He spent his working carreer at the Institute of Musicology of the Serbian Academy of Sciences and Arts where he held all research positions from (1958–2000) and as director he lead the Institute for two decades (1979–2000).
He has been a regular member of the Serbian Academy of Sciences and Arts since 1985, corresponding member of JAZU (Yugoslav Academy of Sciences and Arts) since 1986, corresponding member of SAZU (Slovenian Academy of Sciences and Arts) since 1987, secretary in the Department of Stage Art and Music in Matica srpska (1991–2004), vice president of Matica srpska since 2004, and general secretary of the Serbian Academy of Sciences and Arts since 2007, reelected in 2011.
His research concentrated primarily on the study of Orthodox church music – Byzantine and old Slavonic. He focused particularly on discovery, transcription, critical evaluation and publication of medieval documents. As a consequence of the results of this research the date of the written beginning of old Serbian music was moved back to the 15th century. He always connected musicology research with live music practice, both through performance of the discovered chant from the past, and through recording and studying the still alive Serbian church chanting tradition. Apart from numerous studies in Serbian, English, German, French and Russian, Stefanović edited several collections of works from international conferences, and reviewed a series of musicology monographs and collections.

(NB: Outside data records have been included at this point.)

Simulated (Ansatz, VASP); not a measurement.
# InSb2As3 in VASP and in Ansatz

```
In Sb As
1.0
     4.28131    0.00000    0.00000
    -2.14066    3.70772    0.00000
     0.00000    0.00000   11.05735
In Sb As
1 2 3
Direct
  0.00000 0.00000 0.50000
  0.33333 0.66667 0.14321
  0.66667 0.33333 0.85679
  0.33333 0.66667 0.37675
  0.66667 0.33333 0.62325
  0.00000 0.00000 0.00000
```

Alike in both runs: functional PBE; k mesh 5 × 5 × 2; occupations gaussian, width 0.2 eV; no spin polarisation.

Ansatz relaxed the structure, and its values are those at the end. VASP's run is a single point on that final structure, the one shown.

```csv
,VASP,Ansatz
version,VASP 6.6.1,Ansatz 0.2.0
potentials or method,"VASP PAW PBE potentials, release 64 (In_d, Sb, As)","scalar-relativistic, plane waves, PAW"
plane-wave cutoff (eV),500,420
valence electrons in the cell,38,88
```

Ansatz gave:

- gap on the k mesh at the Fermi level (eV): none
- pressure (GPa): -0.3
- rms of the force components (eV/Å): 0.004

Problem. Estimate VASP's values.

Apart from his work on Orthodox music, he has continuously been engaged in performing both traditional church music. He was the conductor of the Pančevo Serbian Church Singing Society from 1950. He was for many years assistant conductor of Belgrade Academic Choir Branko Krsmanović with whom he toured China in 1957, and the principal conductor of the Belgrade Madrigalists choir. In 1969 he founded the Studio Choir of the Musicology Institute of the Serbian Academy of Sciences and Arts, with which he toured numerous places in former Yugoslavia and most of Europe. The choir was the first to perform both newly discovered pieces of Serbian Medieval music, the music of Byzantine, Bulgarian, Russian, Gregorian and Glagolitic traditions and Orthodox choir music of the 19th and 20th centuries little or not at all known within Yugoslavia. Under Stefanovic the choir made several recordings, CDs and TV programmes. With this choir he also took part at numerous services in Orthodox churches and monasteries throughout former Yugoslavia and Europe.
Stefanović was devoted to the restoration of Velika Remeta monastery, where he prepared the exhibition ‘Old Serbian music and Fruška Gora monasteries’. Although he did not officially teach at any university, he has spent innumerable hours with younger colleagues and students, always ready to help and encourage learning and research work.
Stefanović was awarded the Saint Sava medal of the first degree (1990), decorations of Russian and Romanian patriarchs, the Cross of Merits of the Federal Republic of Germany (1991), golden badge of the Music Youth of Yugoslavia.
Books
Manuscripts of Byzantine Chant in Oxford [Coauthor N. G. Wilson] Oxford 1963,
Old Serbian Music, Examples of church hymns from the 15th century, bilingual, Serbian and English, Belgrade 1975.
Духовни разговори са хиландарским монасима. (Spiritual conversations with the monks of Chilandari), third edition, Belgrade 2005.
Reprints
Карловачко појање: Србљак, Триод, Пентикостар (The Chant of Karlovci), Belgrade 1970-1973.
Audio compact disk
Old Serbian Chant. Transcriptions from neumatic manuscripts 15-19th c. Booklet in English, Belgrade 1998..
Bibliography
Годишњак САНУ за 1976. годину, књ. LXXXIII, Београд 1977, 252-258; Годишњак САНУ за 1985. годину, књ. XCII, Београд 1986, 417-419, Годишњак САНУ за 1995. годину. књ. CII, Београд 1996, 521-525, Годишњак САНУ за 2002. годину. књ. CIX, Београд 2003, 385-391.